Forecast bright for regional growth
According to a recent report by Robert Kavcic, a senior economist at BMO Capital Markets, Waterloo Region’s economy is excelling in comparison to other regions in southwestern Ontario.
“We’re seeing a relatively stable growth in that part of the province,” Kavcic shared.“It’s probably a little faster than the province, overall.”
Kavcic’s report, released two weeks ago, suggests that the Waterloo economy will likely generate 13,000 jobs by the end of 2016, due to Waterloo’s strong diversity, special attention to education and the wide range of services.
If this occurs for the future, this will bring the unemployment rate down by six per cent, a full percentage point below the Ontario average.
In addition, the account claims that Waterloo’s local housing department is currently very well-balanced. Kavcic explained that local housing is reasonably affordable, especially compared to other cities in Ontario.
At 3.9 times the median household income, Waterloo Region’s housing affordability index is third highest of major urban areas. Toronto comes in at 6.6 while Hamilton is 4.2.
However, despite the positive observations made in the report, Kavcic also took note of the declines and struggles that are apparent in the region. These noticeable patterns of struggles, Kavcic said, are ones that need to be resolved for the near future.
“Even though the city outperforms that growth, it is still pretty sluggish by normal standards,” Kavcic said. “Even things in the housing market and population growth are quite a bit softer than they were back in the late ’90s and early 2000s, which was a pretty strong period for the city.”

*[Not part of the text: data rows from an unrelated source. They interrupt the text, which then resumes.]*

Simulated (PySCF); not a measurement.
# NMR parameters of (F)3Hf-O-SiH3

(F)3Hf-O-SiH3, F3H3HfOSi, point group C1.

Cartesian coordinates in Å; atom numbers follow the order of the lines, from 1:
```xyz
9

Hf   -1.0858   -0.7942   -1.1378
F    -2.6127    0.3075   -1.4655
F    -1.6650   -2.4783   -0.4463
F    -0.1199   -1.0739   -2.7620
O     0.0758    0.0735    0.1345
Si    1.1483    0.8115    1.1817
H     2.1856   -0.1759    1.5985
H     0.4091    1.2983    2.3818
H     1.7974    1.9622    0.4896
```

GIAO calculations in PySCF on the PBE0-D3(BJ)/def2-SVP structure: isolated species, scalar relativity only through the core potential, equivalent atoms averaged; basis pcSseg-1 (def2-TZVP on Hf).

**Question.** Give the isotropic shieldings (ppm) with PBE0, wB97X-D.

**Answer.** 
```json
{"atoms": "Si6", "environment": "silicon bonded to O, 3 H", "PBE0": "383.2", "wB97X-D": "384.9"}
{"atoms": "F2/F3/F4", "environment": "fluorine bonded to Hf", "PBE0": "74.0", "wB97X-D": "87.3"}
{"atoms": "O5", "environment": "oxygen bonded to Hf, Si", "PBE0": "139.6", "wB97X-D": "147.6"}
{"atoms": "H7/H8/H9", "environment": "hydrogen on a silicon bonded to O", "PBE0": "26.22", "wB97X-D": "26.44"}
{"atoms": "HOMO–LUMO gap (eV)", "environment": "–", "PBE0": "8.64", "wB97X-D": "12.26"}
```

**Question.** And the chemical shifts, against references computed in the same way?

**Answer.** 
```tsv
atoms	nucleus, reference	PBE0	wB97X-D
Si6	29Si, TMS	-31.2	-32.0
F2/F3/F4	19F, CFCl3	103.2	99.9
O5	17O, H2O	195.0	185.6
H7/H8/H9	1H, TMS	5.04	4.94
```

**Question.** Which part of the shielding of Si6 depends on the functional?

The promise of 13,000 jobs for the future may not be as glamorous as the numbers seem to suggest. Kavcic shared that this kind of data is based on an employment intensification of just more than one per cent per year, which is essentially just below the 1.5 to 1.6 percent average over the previous ten years.
The layoff of about 5,000 employees at Blackberry is one of the most relevant indicators that Waterloo Region still needs to improve economically for the future, according to the report.
Kavcic also shared that the region continues to see manufacturing exporters struggling, due to a slow-moving financial augmentation. He explained that this part of the financial system is still under immense pressure. However, based on a potential pattern he noticed from his report, there may be little to fear in Waterloo.
“We do see a much stronger US economic growth for the second half of the year,” Kavcic predicted. “So that part of the economy could potentially pick up a bit for the next year or two.”
Kavcic shared that there is a possibility that these reports will be done periodically, resulting in their appearances once a year and indicated that he plans on doing an update report in the next six months.